While Games Workshop is trying to put a brave face on the 10.4% drop in revenue over a six month period ending December 1st, 2013 – compared to that same time period in 2012 – investors are understandably concerned as GW stock value has dropped by 24% as well. Games Workshop is indicating the loss of revenue is tied into “the rapid transition from multi-man stores to one-man stores and the reduction of hours across the Group caused disruption in our retail chain.”
Revenue is down in all sales markets including North America (-15%), the U.K. (-12.2%), Continental Europe (-14%), Australia (-18%), and Asia (-18%) during the aforementioned six month period. That time frame also saw the opening of twenty seven new stores as well as the shuttering of twenty stores. GW Chairman and acting CEO T H F Kirby states the company now has “costs under control” and “margins remain strong.” Kirby also indicated the move to stores operated by a single individual “insures that new openings are profitable.”

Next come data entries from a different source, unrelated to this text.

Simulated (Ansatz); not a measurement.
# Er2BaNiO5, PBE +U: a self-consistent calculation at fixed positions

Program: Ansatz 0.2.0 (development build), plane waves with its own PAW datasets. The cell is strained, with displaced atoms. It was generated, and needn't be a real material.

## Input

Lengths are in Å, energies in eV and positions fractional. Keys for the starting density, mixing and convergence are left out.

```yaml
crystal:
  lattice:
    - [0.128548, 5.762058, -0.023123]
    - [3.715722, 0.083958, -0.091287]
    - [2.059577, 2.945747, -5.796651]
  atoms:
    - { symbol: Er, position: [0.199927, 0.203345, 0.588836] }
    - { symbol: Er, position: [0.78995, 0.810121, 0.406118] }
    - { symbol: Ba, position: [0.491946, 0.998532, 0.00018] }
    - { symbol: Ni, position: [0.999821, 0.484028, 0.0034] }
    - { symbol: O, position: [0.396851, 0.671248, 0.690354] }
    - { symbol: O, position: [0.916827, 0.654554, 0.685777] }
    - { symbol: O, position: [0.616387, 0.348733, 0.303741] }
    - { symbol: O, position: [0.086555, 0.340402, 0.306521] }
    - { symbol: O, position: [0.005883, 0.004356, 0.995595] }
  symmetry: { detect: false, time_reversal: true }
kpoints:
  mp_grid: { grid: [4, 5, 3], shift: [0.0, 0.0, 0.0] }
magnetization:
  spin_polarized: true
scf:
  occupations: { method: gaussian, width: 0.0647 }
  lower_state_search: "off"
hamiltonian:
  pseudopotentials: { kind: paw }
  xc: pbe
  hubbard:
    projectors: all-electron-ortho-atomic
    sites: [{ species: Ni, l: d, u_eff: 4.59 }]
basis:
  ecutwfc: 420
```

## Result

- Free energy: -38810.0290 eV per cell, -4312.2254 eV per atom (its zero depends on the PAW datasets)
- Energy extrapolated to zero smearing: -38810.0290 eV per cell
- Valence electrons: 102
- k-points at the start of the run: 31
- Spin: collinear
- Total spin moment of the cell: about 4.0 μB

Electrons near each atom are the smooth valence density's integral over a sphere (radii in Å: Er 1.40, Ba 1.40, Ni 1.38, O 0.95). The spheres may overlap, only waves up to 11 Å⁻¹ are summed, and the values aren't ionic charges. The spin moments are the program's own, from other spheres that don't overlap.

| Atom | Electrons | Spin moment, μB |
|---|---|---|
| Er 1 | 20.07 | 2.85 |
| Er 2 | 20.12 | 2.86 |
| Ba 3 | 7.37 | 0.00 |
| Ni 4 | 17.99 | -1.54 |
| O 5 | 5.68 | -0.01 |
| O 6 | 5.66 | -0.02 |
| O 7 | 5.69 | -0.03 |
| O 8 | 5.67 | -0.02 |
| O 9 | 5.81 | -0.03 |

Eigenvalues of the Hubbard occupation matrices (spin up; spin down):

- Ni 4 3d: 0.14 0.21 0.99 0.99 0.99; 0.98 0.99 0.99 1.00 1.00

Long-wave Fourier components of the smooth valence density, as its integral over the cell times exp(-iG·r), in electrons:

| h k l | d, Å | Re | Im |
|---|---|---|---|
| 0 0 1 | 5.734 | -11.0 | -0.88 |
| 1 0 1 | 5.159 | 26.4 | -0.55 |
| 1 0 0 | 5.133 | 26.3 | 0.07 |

The reality is GW continues to lose market share around the globe, especially in North America, due to two factors: A) Changes to how retailers can order and restock GW products have made carrying GW lines a bigger headache and even less profitable for independent game stores and, B) Many new competitors offering vibrant and affordable alternative systems which have grabbed the imagination of miniature gamers while GW continues to rehash and repackage offerings in what appear as nothing more than attempts to bleed customers’ wallets dry.
While GW continues to release interesting and high quality miniatures, their treatment of independent retailers, insane pricing model, and seeming constant cash grabs will only accelerate the downward trend of the once rock solid company.